Any help would greatly be appreciated.
In a lotto, each week 5 balls are selected at random, without replacement,
from an urn that contains 39 balls numbered 1, 2,...39. A player bought a
ticket with his choice of 5 different numbers. If all 5 of the numbers
drawn from the urn match the player's numbers, then he is a Big Winner. If
exactly 4 of the 5 numbers drawn from the urn match 4 of the player's
numbers, then he is a Little Winner. Suppose that John buys a ticket with
the numbers 1, 2, 3, 4, 5; and suppose that Mary buys a ticket with the
numbers 2, 3, 4, 5, 6.
1. Find the probability that John and Mary will have at least
one Big Winner or Little Winner ticket between them.
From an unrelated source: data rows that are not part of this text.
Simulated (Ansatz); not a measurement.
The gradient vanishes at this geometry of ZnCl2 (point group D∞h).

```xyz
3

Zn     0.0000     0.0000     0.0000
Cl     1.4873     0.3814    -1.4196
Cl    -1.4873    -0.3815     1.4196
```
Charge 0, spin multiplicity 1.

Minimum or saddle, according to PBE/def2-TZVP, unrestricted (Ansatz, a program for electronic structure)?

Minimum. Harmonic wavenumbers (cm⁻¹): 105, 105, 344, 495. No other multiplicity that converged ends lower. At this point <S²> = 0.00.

Consider two dice, each with faces colored red, white, or blue. One of
the dice is colored red on the faces numbered 1 and 6, white on faces 2
and 5, and blue on faces 3 and 4; the other die is red on faces 1, 2, 3,
and 4, white on face 5, and blue on face 6. Suppose that one of the dice
is chosen at random and rolled 10 times, and then the remaining die is
rolled 10 times.
2. Find the probability that the second die will produce the
same sequence of colors as the first.
3. Suppose that the first roll of the first die produces a red
face. Find the probability that the first roll of the second die
will also be red.